In this Python tutorial, we will discuss what is **matplotlib inline** in Python, and we will also cover the following topics:

- What is matplotlib inline in python
- Why matplotlib inline is used
- How to use matplotlib inline
- matplotlib inline jupyter
- matplotlib inline in pycharm
- matplotlib inline in spyder
- matplotlib inline in vscode
- matplotlib inline vs notebook

## What is matplotlib inline in python

IPython provides a collection of several predefined functions called **magic functions**, which can be used and called by command-line style syntax. Basically, there are two types of magic functions, **line-oriented** and **cell-oriented**.

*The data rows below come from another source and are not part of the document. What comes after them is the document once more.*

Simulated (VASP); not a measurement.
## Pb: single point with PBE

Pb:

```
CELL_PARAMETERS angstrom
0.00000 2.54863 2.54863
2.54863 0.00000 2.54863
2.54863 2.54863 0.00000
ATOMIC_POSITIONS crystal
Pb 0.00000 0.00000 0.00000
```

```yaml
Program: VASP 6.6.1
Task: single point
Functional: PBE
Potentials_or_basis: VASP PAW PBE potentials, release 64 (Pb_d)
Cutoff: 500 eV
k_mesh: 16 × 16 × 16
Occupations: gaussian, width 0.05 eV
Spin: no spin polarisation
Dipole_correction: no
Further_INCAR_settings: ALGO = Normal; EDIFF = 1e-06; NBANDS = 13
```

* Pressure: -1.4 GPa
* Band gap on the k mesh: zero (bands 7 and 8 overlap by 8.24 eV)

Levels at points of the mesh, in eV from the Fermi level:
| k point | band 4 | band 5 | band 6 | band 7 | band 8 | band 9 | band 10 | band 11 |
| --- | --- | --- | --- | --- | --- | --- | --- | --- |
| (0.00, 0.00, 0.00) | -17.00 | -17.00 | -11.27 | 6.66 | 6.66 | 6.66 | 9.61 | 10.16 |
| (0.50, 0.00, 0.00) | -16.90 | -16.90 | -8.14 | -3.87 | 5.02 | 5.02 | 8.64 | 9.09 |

**Line-oriented magic functions**(also called**line magics**) start with a percentage sign (**%**) followed by the arguments in the rest of the line without any quotes or parentheses, as same as an OS command-line calling of a function. These functions return some result hence can be stored by writing it on the right-hand side of an assignment statement.

Some **line magics**: %alias, %autowait, %colors, %conda, %config, %debug, %env, %load, %macro, **%matplotlib**, %notebook, etc.,

**Cell-oriented magic functions**(also called**cell magics**) start with two percentage signs (**%%**) followed by the arguments in the whole cell, that is in the rest of the line and also lines below it in a separate argument.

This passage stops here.